Enjoying the Tamiya Marder

By Andrew Dextras


This is my 1/35 Tamiya Marder III with Friul tracks and Jordi Rubio barrel, plus the scratchbuilt fighting compartment cover supports.

Germany’s Waffenamt started development of the Marder series of self-propelled anti-tank guns in late 1941 to increase the mobility of anti-tank weapons by mounting them on a variety of available non-standard and war-weary tank chassis. With the unexpected threat posed by the heavily armoured Soviet T-34 tanks, the Marder was simply another ”interim solution”, called for until more effective and perfected designs could be developed.

The resulting series of vehicles was a real patchwork of technologies, guided by the principle ”use whatever is available”. Marders were based on proven chassis of obsolete tanks, as well as on those of captured French tanks. They were armed not only with the familiar PaK 40 anti-tank guns, but also captured Soviet 76.2mm field guns.

All Marder series vehicles suffered from a rather high profile making them vulnerable in the field. Vehicles were open at the top, and the thin armour could not protect the crew against anything but small-arms fire. But despite these disadvantages, the Marders successfully provided Panzer, Panzergrenadier and Infantry Divisions with mobile and powerful anti-tank weapons.

Despite the makeshift character, a high production number was reached. 2,812 Marders were manufactured from April 1942 to May 1944.

The Tamiya Marder

The Tamiya Marder III (and my model) depicts a Sd.Kfz.139 
Panzerjäger 38(t) für 7.62cm PaK36(r). This version was based
on the Czech PzKpfw 38(t) tank with its turret removed. 363
vehicles of this variant were produced by BMM between April 1942 and February 1943.

Once in awhile a kit is released that appears to be on everyone’s ”most wanted” list. Released in 2001, Tamiya Marder counts in this category.

Examining the kit, everything that I expected about the quality of the new-mould from Tamiya was there. The five sprues contain some of the finest plastic mouldings and detail your money can buy. The lower hull was a multi-part assembly so that all the rivets could be rendered correctly. The roadwheels are especially nicely detailed and include bolt detail on the rear faces. The kit includes a movable gun and two crew figures. Also included on the sprues are some detail parts like multi-part crew seats and spare ammunition rounds.

The assembly went very quickly and I didn’t encounter any problems, count on that! However, even the best injection armour kit can still benefit from a replacement gun barrel and tracks. This is what I did, picking the new individual link tracks from Friul Model and the turned metal gun barrel from Jordi Rubio.

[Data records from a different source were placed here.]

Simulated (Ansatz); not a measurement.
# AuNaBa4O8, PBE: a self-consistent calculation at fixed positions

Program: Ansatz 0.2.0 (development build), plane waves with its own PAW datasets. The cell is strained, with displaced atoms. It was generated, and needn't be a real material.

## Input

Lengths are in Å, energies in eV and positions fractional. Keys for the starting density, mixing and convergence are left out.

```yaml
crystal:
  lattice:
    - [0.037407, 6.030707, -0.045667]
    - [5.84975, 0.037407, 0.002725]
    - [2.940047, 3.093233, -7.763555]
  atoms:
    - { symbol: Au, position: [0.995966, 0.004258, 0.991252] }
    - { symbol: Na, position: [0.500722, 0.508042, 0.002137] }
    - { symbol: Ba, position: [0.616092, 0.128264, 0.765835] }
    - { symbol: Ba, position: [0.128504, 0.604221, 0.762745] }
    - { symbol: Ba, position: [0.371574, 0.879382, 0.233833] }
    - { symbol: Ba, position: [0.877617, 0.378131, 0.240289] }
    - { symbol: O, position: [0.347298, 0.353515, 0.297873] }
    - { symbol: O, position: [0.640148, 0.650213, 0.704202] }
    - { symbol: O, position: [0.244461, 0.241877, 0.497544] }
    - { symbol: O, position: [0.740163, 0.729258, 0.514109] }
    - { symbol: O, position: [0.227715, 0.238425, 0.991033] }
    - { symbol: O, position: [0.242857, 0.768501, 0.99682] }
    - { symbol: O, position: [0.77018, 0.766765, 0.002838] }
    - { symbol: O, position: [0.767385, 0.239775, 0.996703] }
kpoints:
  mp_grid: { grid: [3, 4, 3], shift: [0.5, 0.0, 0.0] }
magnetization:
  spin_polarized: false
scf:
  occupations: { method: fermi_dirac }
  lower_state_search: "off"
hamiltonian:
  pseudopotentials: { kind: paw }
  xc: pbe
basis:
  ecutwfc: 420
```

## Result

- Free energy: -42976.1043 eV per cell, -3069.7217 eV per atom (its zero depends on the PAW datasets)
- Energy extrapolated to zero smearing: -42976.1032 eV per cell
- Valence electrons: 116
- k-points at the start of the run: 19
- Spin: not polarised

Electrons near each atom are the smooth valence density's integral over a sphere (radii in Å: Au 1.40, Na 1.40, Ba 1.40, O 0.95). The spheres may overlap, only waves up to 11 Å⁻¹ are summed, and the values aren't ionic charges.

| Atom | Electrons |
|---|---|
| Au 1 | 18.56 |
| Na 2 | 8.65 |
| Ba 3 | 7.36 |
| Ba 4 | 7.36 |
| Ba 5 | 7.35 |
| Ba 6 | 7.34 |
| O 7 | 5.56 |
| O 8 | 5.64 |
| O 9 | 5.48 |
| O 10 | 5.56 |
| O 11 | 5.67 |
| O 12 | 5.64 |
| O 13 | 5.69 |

The gun compartment was sufficiently detailed in the kit, containing things like the main gun plate, gun supports, ammunition racks, but I also added scratch-built supports for the tarpaulin cover for that final touch.


For paining of my models I rely on airbrushing. I find that you cannot beat the sprayability, quick drying time and easy cleanup of acrylic model paint. For my Marder I used Tamiya acrylics, which in my opinion are one of the more hassle-free, occasionally I also use Gunze Sangyo. However, I prefer Humbrol enamels for brush-painting of details such as tools and handles.

For airbrush work I generally thin my paints to a ratio of 60% thinner to 40% paint.

Painting began with a pre-shade coat of black. The pre-shade coat does not need to be very thick, just enough to cover the model.

The next step was to apply the base coat of dark grey for the model. I let the paint build up in very light coats and let a bit of the black pre-shade coat show through to give the depth to the finish.

As a matter of principle, I try to not use decals on my models so I airbrushed the markings using Eduard’s Express masks.

I keep changing my finishing techniques quite a bit and am constantly looking for ways to improve my weathering. I have gotten away from the standard dry-brushed look in my last few models, including this one, and I am trying to fool around with more metallic shades to show wear. For my Marder I opted for a post-shading technique using Tamiya acrylics. Some pastel dust was also used for streaks.

I have never used a clear coat on any of my models. It may give you some added protection in some cases, but dull coat ”flattens” the appearance of the model, is a tricky thing to apply and has been known to ruin a few models so I don’t take the chance if I don’t have to. Having painted the markings or using dry transfers, you shouldn’t have to dull coat the model.


This project was one of those which were both quick and very very enjoyable. This kit is one of those where you just need to add glue and shake the box, and while some modellers may argue that the child’s play construction takes the fun out of modelling, I do not quite agree. This kit allows you to put all the more effort where your skills are needed most – in painting and the realistic finish. Keep them coming, Tamiya.